Secretless authentication is a pattern that keeps long-lived credentials out of application code and runtime memory wherever possible. Instead of exposing secrets directly to workloads, the access path mediates credential delivery at connection time, reducing the chance that stolen configuration or code reveals reusable access.

Expanded Definition

Secretless authentication shifts trust away from embedded long-lived secrets and toward mediated, short-lived credential exchange at the moment a workload needs access. In NHI operations, that usually means an application, agent, or pipeline receives access through an identity-aware control plane rather than storing API keys, certificates, or passwords in code, images, or environment variables. Definitions vary across vendors because some products call this “secretless,” while others describe the same pattern as ephemeral credential brokering or just-in-time access.

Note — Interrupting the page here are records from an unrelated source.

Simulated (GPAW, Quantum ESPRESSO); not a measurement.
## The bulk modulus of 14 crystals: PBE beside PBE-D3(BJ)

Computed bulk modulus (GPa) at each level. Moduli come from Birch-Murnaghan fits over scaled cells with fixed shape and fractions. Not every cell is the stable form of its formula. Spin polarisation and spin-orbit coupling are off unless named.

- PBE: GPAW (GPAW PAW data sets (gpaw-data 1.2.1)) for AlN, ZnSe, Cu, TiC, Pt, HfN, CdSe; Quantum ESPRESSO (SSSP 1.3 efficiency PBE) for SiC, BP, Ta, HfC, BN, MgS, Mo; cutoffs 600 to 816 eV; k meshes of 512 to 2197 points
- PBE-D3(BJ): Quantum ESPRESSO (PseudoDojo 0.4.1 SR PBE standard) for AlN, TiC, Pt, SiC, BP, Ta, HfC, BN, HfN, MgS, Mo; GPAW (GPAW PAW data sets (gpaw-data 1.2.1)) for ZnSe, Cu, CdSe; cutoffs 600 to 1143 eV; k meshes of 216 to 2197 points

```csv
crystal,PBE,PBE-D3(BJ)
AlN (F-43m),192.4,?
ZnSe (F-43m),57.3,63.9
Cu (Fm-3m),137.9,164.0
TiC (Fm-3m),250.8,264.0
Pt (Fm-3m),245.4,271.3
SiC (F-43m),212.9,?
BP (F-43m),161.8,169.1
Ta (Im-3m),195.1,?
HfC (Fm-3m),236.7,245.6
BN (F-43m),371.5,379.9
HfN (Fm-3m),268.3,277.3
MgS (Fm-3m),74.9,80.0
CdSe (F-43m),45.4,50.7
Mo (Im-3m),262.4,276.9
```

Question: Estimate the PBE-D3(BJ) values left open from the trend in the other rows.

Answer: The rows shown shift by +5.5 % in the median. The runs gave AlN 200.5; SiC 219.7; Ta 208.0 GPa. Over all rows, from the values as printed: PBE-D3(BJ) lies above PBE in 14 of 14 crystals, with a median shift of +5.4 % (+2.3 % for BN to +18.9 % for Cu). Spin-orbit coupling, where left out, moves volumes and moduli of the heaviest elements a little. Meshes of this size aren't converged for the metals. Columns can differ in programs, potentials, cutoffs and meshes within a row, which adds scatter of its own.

The practical distinction is governance: secretless authentication reduces the blast radius of code theft, repository exposure, and misconfigured CI/CD systems, but it does not eliminate the need for authentication, authorization, or auditability. The strongest implementations pair workload identity, policy enforcement, and rotation discipline so the access path can be verified without making the secret reusable. The OWASP Non-Human Identity Top 10 treats secret handling as a core NHI risk area because exposed credentials remain one of the fastest ways to turn a configuration issue into account compromise.

The most common misapplication is calling any vault lookup “secretless,” which occurs when a workload still persists reusable credentials in memory, logs, or local config after retrieval.

Examples and Use Cases

Implementing secretless authentication rigorously often introduces latency, platform dependency, and identity orchestration overhead, requiring organisations to weigh reduced secret exposure against added operational complexity.

  • A build job in a CI/CD pipeline fetches a short-lived token at connection time instead of reading a static cloud key from the repository. That pattern directly addresses the exposure patterns discussed in the CI/CD pipeline exploitation case study.
  • An AI agent accesses a database through an identity broker that issues a temporary credential based on policy and runtime context. In that model, the agent gains access only for the approved task window, which aligns with the operational intent behind Guide to the Secret Sprawl Challenge.
  • A microservice authenticates to another service through workload identity federation instead of shipping a certificate in a container image. This is consistent with the broader direction of the OWASP Non-Human Identity Top 10, which pushes teams to eliminate static access paths.
  • A secrets broker injects access only at connection time for a database session, then discards the credential when the session ends. That reduces the chance that an attacker who lands in runtime memory can reuse the secret later.
  • An engineering team replaces environment-variable secrets with ephemeral tokens, but keeps fallback passwords in a config file. That is not secretless authentication in practice, because the fallback path reintroduces the same exposure surface.

For a real-world view of how exposed secrets can be harvested from software supply chains, see the Shai Hulud npm malware campaign and the Reviewdog GitHub Action supply chain attack.

Why It Matters in NHI Security

Secretless authentication matters because most compromise paths still begin with a secret that was easier to copy than to govern. NHIMG research shows that 91.6% of secrets remain valid five days after the targeted organisation is notified, which means a leaked credential often stays usable long after detection. That delay is exactly what secretless patterns are meant to blunt.

When teams rely on static secrets, they create durable access for service accounts, bots, deployment tools, and agents that may never be rotated correctly. Secretless approaches support ZTA and ZSP goals by making access more contextual, more ephemeral, and easier to revoke without hunting through source code or old container builds. They also fit better with modern NHI governance because they reduce the number of places where Secrets can accumulate, be copied, or be accidentally exposed. For broader context on how credential sprawl translates into breach activity, the 52 NHI Breaches Analysis and Shai Hulud npm malware campaign show how quickly exposed credentials can be operationalized.

Organisations typically encounter secretless authentication as a requirement only after a repository leak, pipeline compromise, or workload impersonation event, at which point the approach becomes operationally unavoidable to address.

Standards & Framework Alignment

This section maps relevant standards and security frameworks to the operational risks and controls described in this guidance.

OWASP Non-Human Identity Top 10 address the attack and risk surface, while NIST Zero Trust (SP 800-207) and NIST CSF 2.0 set the governance and control requirements practitioners need to meet.

Framework Control / Reference Relevance
OWASP Non-Human Identity Top 10 NHI-02 Focuses on secret management risks and eliminating exposed non-human credentials.
NIST Zero Trust (SP 800-207) PA-4 Supports policy-driven, per-request access decisions central to zero trust.
NIST CSF 2.0 PR.AC-1 Identity and credential governance underpins secure access to systems and data.

Remove static secrets from workloads and enforce ephemeral credential delivery for NHI access.